The case also highlights the problems that poor people have with inadequate legal representation. Fentress said he saw his lawyer twice — first when his family retained him, and then again in court.

Fentress owes his liberation from prison to a fluke. He was incarcerated in the Keene Mountain Correctional Center in far southwest Virginia. In Virginia’s correctional system, inmates the same geographic area band together even if they didn’t know each other outside of prison — D.C. guys with D.C. guys, Tidewater guys with Tidewater guys, and so on. As a Richmonder, Fentress fell in with a man named DeAnthony Doane from Fairfield Court, a housing Richmond project. Doane bragged about the many crimes he’d committed. One day he was talking about a drunk white guy he’d shot. To Fentress, the incident sounded remarkably like the case for which he’d been convicted.

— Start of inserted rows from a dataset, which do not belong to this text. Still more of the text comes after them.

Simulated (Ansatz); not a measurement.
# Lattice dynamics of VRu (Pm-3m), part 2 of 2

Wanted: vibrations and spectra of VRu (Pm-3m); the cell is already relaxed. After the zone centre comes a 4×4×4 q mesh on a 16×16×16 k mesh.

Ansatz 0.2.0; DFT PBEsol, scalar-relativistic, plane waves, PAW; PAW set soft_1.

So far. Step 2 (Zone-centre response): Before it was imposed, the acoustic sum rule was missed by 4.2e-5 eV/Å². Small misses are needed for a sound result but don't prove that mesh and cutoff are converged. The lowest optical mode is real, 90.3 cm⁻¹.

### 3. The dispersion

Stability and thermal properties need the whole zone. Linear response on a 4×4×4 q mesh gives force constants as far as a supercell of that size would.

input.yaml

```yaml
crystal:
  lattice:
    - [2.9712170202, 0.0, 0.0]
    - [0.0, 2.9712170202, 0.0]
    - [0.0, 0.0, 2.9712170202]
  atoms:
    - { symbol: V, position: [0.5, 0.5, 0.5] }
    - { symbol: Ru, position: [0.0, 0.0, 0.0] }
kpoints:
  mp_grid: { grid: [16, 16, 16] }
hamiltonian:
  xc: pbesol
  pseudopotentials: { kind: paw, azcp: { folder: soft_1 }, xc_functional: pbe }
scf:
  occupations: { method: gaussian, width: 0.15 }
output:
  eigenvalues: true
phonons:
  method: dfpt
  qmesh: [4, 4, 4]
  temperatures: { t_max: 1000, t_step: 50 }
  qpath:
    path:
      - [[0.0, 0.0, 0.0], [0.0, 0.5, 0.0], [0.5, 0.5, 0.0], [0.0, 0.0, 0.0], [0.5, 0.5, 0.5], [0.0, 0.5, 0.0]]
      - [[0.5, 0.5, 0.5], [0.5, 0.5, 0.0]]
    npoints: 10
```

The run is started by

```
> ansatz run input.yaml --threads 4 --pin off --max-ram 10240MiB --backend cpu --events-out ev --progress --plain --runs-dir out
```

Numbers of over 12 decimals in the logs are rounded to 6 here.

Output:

in 2014 Doane wrote an affidavit confessing to the shooting. He said he didn’t normally do business in Midlothian Village, and he wasn’t expecting two intoxicated white people. The “gun went off,” the white guy ran away, and he had no idea that he had died.

Armed with Doane’s confession, Fentress asked to be released. But he entered judicial hell. One judge heard his appeal but dismissed Doane’s affidavit on the grounds that convicts frequently confess to each others’ crimes. Fortunately for Fentress, the Innocence Project picked up his case. The UVa law students’ inquiries revealed several irregularities, including the fact that Foley’s female companion had lied about not being intoxicated the night of the killing and the fact that she had identified a person different from Fentress in a police line-up. The Innocence Project filed a request for a gubernatorial pardon from Governor Terry McAuliffe in 2017. Three years later, Governor Ralph Northam granted the pardon.

Fentress reacted to his release from prison by rolling on the ground in joy. Photo credit: The Innocence Project.

“This is so beautiful,” Fentress told Charlottesville Tomorrow. “I am in society. I am 40 years old. I am supposed to be able to produce and be able to function as a man. This is what life is supposed to be.”
UVa law students have started a “Support Rojai Fentress’s Freedom” page on GoFundMe. The fund has reached $60,000 of its $70,000 goal.

Bacon’s bottom line: Virginia’s criminal justice system is flawed. Innocent people get convicted, guilty people go free. We can hope that miscarriages of justice like this one are rarer now that the crack epidemic has subsided and the number of shootings and murders has declined since 1996, but as the military saying goes, hope is not a plan. I question the notion, held by many Virginia legislators, that reducing sentences and releasing people early from prison is an adequate answer. Letting guilty people go free does not help people who were wrongfully convicted. Rather, we should focus on efforts on making sure that no more innocents like Rojai Fentress, are imprisoned. Ever.